St. Patrick's Day: Known for Wild Weather
UPDATED March 15, 2013
By WeatherBug Meteorologists
St. Patrick`s Day, observed on March 17th, celebrates the life of a man who, legend has it, drove the snakes out of Ireland. Falling just a few days before the vernal equinox, the weather associated with this holiday can vary greatly, ranging from warm and sunny, to a major snow storm.
St. Patrick`s Day falls at the time of year when winter is coming to an end and spring is getting started. Whenever there is a change of seasons such as this, there is a possibility for severe weather to develop. Cold air is still trying to funnel in from the north, while warmer air is trying to push in from the south. Wherever these two air masses collide, there lies a possibility for a storm to form.
The winter of 1891 - 1892 recorded almost no snowfall for the Nashville, Tenn. region. By mid-March, it was thought that any chance of winter weather was over for the season. It`s not surprising that people thought this, given that the temperatures were in the mid 60s to lower 70s earlier in the month.
Things changed on March 13 of that year, as a strong cold front crashed into the South. After about 5 inches of snow fell in the region between March 14th and 15th, this snow began to melt on the 16th as the temperature rose to 39 degrees. Nashville, then celebrated St. Patrick`s Day with a 17-inch snowfall that started in the early morning hours and continued throughout the day. In Memphis, 18 inches of snow fell, while the town of Riddleton, Tenn., received 26 inches! To this day, this storm still holds the daily snowfall record for Tennessee. The storm has been dubbed the "St. Patrick`s Day Snowstorm of 1892."

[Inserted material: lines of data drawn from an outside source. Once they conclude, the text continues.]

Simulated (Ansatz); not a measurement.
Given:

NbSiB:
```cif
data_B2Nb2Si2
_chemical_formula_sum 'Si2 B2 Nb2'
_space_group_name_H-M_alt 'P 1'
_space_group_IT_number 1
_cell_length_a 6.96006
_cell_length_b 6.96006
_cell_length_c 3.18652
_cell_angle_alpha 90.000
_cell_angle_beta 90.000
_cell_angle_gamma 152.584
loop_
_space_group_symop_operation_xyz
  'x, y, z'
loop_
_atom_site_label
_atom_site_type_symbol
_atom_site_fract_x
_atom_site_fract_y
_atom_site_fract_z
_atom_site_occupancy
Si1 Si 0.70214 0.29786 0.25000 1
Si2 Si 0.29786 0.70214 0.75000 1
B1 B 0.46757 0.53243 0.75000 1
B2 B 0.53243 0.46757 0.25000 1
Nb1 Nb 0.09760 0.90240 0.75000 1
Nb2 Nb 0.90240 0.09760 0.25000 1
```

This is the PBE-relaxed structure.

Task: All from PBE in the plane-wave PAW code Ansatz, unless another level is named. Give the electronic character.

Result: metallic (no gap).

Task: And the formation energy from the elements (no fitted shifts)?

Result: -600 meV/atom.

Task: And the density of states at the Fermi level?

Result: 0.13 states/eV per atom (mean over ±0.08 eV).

The Volunteer State is not the only place to celebrate St. Patrick`s Day with a snowstorm. Boston got into the act in 1956. Dubbed "St. Patrick`s big snow," nearby Blue Hill Observatory recorded 12.6 inches of snow.
On the flip side of the scale, severe weather on St. Patrick`s Day is also a sign of an approaching astronomical spring. In fact, the warmer South has seen its share of nasty St. Patrick`s Day weather memories. In 1985, Venice, Fla. was awakened in the early-morning hours by a strong F3-tornado ripping through town. The tornado destroyed 55 homes and damaged 200 others. Two people were killed in the tornado while 45 others were injured.
In 1990, a slow-moving cold front crept across the Southeast, causing torrential rains. In the 24-hour period on March 17, areas across southern Alabama saw up to 16 inches of rain. Mobile, Ala. recorded 10.63 inches of rain that day. Flooding across the Southeast killed 22 people. Elba, Ala. was flooded with anywhere from 6 to 12 feet of water with more than $25 million in damages. Twenty-six Alabama counties were declared disaster areas with more than $100 million in damages.
St. Patrick`s Day is a hliday where everyone is Irish for a day... But as you celebrate the holiday and wear your green, be wary of the skies!